From the Phnom Penh Post, October 29 - November 11, 1999

Making monkeys of men in lakhaoun khaol

By Sarah Stephens

Demonic grinning monkey masks loom down at the visitor, some painted violent red, others icy blue. Intricate designs on the faces are offset by towering gold headpieces, creating a regal yet eerie effect. These are hand-made masks of lakhaoun khaol, a form of Khmer theater, and they are the main draw of a new exhibition opening this week in Phnom Penh, at the newly renovated Reyum Gallery (formerly known as "Situations").

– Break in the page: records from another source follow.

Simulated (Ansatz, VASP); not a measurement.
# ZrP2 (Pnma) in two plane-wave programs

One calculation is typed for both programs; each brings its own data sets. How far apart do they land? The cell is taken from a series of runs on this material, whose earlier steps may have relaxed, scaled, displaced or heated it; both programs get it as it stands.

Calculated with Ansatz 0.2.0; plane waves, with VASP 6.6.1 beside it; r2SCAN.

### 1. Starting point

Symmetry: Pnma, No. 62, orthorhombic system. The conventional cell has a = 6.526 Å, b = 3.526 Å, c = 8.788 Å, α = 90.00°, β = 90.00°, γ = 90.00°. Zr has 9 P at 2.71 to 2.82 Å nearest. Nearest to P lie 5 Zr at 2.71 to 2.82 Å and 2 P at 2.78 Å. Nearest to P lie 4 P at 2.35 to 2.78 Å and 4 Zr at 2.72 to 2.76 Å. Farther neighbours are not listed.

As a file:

Lakhaoun Khaol, or as it has been translated, "monkey theater", is the name given to a famous section of the Reamker (the Cambodian version of the Hindu epic the Ramayana), where armies of monkeys and demons enact a vicious battle. Dancers mimicking monkey behaviour spring across the stage in leaps and bounds, wearing intricate jeweled costumes and the brightly-painted masks. But the story behind Lakhaoun Khaol is almost as fascinating as the dance itself, and, say the curators, is a key element to the exhibition.

"There were two types of Lakhaoun Khaol," says Ly Daravuth, co-curator of the exhibition. "There was firstly what I would call the high version, the court version which was performed at the palace. And then there is the village version, the local performances, which have significant variations."

While the court version is the one that most tourists and those living in Phnom Penh will have seen, Daravuth and co-curator Ingrid Muan stress that the village variation is just as important, if not more so, because of its ritualistic meaning.

The origins of the dance are unclear, but it is certain that in the nineteenth century, the Royal Palace sent talent scouts out into the provinces to find dancers who could perform lakhaoun khaol, in order to create a royal troupe. Traditionally performed by men only (as it still is in the provinces), the dance eventually became most popular when performed by the Palace's female-only troupe.

In the village of Vat Svay Andaet, where the dance is performed annually at New Year, superstitious meaning is attached to the performance, explains Daravuth."The important thing for them is that they believe that they must provide a good performance, and must perform it at the right time, or great calamities will befall the village".


Male dancers , above and below, portray typical warrior monkey poses wearing some of the masks created for the exhibition.

Left, a partly completed mask.
Photos: Darren Campbell

According to villagers, in 1966 a section of the play where characters pray for rain was suddenly answered far too literally. Despite scorching heat and dry weather for many months, in the middle of the performance the heavens suddenly opened, drenching the participants and forcing the cancellation for the rest of the seven-day extravaganza. "And in 1964," adds Muan, "the first four days of lakhaoun khaol were performed in the village, but they then decided to take the rest of the performance to another village. When they returned home, there was an outbreak of cholera, which killed 800 people." Since then the villagers have been careful to prepare the play in exactly the right way, with special ceremonies created to appease the spirits before the play starts.

"Villagers go into a trance, and call on the spirits of the demons and monkeys," explains Muan. "The masks themselves are believed to come to life, with the spirits inside them... Gestures are made over their eyes, as if opening them, and finally a mirror is placed in front of the mask so that the spirit can see what it looks like, and who it is."

The exhibition features old photographs and descriptions of village-based as well as court-based performances, but the real draw is a set of lakhaoun khaol masks, 30 in all, commissioned for the show and created by master lacquer-maker An Sok. Regular gallery-goers may remember samples of An Sok's work being shown earlier this year in a traditional art exhibition at the gallery.

"This is a continuation of the earlier theme," says Daravuth, explaining that the gallery now comprises the whole building rather than just a small section, as before. "We have expanded, so now we are looking much more at the mysteries of the whole performance, rather than just the masks."

The exhibition is running from now until the end of the year at Reyum Gallery, Street 178, No 47.